Not sure if we should get a small trailer for the Element or figure another way to attach the Thule feet to roof? Or, maybe another 1/2 rack system with different attachment point for the front? We frequently carry 2 canoes so really need something to handle the 78" racks. Just looking for some thoughts and ideas? Thanks. WW

get it welded
Then just keep an eye on it. Go to a welding shop and see if they can take care of you.

not very familiar with Thule products …

– Last Updated: Apr-04-11 6:53 PM EST –

..... are these your rack bases (feet) ,

the ones that say 430 Tracker ll Foot pack ??

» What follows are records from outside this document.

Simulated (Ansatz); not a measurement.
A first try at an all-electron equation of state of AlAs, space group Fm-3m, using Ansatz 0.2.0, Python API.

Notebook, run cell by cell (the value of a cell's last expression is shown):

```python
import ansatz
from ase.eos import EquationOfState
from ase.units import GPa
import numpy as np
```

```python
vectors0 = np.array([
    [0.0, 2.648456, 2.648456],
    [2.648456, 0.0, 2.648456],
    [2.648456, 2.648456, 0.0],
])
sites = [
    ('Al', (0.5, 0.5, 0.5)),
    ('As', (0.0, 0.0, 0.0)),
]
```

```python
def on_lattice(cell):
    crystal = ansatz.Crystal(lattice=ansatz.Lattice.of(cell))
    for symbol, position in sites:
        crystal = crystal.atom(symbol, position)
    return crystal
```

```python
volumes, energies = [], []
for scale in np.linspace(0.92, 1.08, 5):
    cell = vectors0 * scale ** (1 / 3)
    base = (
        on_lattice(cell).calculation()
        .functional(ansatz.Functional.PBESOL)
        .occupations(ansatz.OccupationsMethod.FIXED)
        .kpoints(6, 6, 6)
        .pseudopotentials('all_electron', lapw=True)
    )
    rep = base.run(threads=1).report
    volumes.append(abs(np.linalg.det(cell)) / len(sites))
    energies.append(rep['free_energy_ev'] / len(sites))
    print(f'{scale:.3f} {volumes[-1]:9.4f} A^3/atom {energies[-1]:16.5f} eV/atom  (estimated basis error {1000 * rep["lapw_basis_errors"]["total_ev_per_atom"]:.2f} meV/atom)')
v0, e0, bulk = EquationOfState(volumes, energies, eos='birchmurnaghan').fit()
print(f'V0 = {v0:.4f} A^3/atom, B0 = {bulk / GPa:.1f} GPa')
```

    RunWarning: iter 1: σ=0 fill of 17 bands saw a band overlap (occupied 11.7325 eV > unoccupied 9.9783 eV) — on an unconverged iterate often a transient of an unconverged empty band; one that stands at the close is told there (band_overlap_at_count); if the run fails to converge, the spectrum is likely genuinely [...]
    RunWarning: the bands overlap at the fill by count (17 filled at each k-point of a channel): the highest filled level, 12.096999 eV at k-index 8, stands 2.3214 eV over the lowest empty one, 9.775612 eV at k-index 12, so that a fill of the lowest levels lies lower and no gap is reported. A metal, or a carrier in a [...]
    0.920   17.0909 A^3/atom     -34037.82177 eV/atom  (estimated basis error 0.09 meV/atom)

From what I see in the installation guide , it looks like there is a base part (a Thule component) that attaches into an existing rail slot on the auto's roof (part of auto) ... it (the Thule base) is attached with two special bolts and triangular nuts (Thule components) into the rail .

Can you be more specific about "what" metal part is tearing/cracking ... is it the base part of the Thule foot itself ?? ... is it the existing rail slot on the auto ?? ... is it the actual tin roof of the auto ??

You’ve been working in the city too long

– Last Updated: Apr-04-11 7:08 PM EST –

Just weld the sucker and slap some paint on it.

edit: Weld the feet to pads, pads to roof. If you feel like a Yuppie and want to avoid the redneck look, get the top sprayed with that pickup bed protection like this one.

Thule Feet are Fine

– Last Updated: Apr-04-11 10:17 PM EST –

It's the sheet metal at the built in attachment points on the roof. The Element actually has built-in attachment points on the roof. I'll take a picture tomorrow. Talked with a friend who is a welder by profession and he too feels this would be a weak spot and wouldn't be worth the risk.

Cliff, guess I'm getting soft and "Yuppified" LOL! But I DO like the idea of the pickup bed roof coating on the roof. Great idea IMHO! WW

cross bar
I saw this happen on another car. The rear of the factory rack was secure, the front of the factory rack was not. The owner elected to use an additional cross bar in front of the factory rack. So, using the factory rack for rear support but the new additional cross bar for the front.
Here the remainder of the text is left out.